Friday, December 5, 2008

Ginkgo Petrified Forest S.P. - Part I

Ice-rafted erratic boulder stranded above Columbia River

(Cayuse Creek drainage, eastern Kittitas County)

NEW VIDEO: Petrified Tree

Each time I visit Frenchman Coulee I find myself looking to the west side of the Columbia River. The Cayuse Creek and Whiskey Dick Creek areas appear to have been blasted by violent Ice Age Floodwaters that swept over the Columbia Basin near the end of the last Ice Age.

Last Sunday I decided to take a loop hike across Ginkgo Petrified Forest State Park to Whiskey Dick Creek then west for several miles before walking back to my starting point. The wildlife, petrified wood and numerous Ice Age Flood features kept me entertained all day.

Most of the images will enlarge if you click them.

Frenchman Coulee Road.
Looking west from Frenchman Coulee

Frenchman Coulee Aerial View.
Note: Cayuse Creek on the other side of Columbia River. If you're familiar with "The Feathers" in Frenchman Coulee, the feature is identified in photo.

In his book "On the Trail of the Ice Age Floods", geologist Bruce Bjornstad points out:

Of special interest is a high, sculpted-out area in the steep wall of basalt visible on the opposite side of the Columbia River from Frenchman Coulee. Like a giant fire hose, a forceful jet of floodwater hit this rock wall head on after cascading through Frenchman Coulee.

Many pieces of petrified wood in the park are only partially exposed.

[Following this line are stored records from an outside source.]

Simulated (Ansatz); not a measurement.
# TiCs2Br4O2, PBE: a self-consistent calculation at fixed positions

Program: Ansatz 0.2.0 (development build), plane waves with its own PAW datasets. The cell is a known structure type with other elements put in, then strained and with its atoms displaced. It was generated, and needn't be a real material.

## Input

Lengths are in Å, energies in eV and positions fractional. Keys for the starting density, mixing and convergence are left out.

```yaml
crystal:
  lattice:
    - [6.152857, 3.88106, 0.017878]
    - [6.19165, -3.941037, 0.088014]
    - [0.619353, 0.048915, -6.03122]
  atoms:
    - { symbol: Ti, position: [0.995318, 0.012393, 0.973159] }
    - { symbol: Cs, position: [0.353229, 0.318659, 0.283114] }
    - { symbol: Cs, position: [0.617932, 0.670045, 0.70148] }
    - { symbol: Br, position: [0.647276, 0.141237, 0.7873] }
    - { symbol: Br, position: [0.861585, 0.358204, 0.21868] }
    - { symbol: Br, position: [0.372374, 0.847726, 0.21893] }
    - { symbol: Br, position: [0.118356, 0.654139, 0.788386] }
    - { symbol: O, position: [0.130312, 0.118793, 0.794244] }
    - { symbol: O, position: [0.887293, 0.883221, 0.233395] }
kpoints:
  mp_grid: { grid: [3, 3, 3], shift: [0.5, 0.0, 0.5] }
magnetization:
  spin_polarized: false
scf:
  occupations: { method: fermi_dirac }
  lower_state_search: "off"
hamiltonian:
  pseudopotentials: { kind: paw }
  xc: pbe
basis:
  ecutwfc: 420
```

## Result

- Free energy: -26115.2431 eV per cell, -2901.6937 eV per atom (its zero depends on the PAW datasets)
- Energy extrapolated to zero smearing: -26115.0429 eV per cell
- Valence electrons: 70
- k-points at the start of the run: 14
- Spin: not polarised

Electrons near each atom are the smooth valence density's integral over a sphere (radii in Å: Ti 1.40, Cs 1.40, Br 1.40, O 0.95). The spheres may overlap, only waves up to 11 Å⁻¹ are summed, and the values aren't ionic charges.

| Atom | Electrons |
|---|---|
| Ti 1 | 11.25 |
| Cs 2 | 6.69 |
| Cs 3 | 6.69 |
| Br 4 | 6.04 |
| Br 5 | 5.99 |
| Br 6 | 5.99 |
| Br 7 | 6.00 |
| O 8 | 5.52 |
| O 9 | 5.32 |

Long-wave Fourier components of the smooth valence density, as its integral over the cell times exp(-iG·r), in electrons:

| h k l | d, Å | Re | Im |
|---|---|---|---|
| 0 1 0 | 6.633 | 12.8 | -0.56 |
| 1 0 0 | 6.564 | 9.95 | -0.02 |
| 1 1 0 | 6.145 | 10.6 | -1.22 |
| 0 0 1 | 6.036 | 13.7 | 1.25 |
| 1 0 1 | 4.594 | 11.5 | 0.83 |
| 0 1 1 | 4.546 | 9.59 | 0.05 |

Ginkgo Petrified Forest State Park is an amazing place. Start with Columbia River Basalt Group lava flowing into the area from the southeast, building layer upon layer. About 15.5 million years ago some of the basalt in the Vantage area was covered by debris (ash, dirt, rocks, trees) carried by at least one lahar (volcanic mudflow) flowing from the west or northwest. The course of the Columbia River was obstructed and a large shallow lake formed in the Vantage area. The lake held a mixture of water logged trees, some from the Vantage area but many other species carried by the river and lahar(s).

When the basalt flows resumed, water and mud provided protection for some of the trees and prevented them from burning. The lake disappeared under the basalt and the logs were entombed. Water draining through the cooling basalt slowly petrified the logs.

"Ginkgo logs are so well preserved because they were rapidly buried and sealed off from exposure to air. If the logs had come to rest on the surface they would have rotted and decomposed to nothing. But being deeply buried there was no oxygen or animals/microbes for decomposition."
Bruce Bjornstad

So ... We started with basalt flows, then lahars, cover that mess with more basalt, let things cool off for a few million years ... Don't get too relaxed Vantage because here come the Ice Age Floods!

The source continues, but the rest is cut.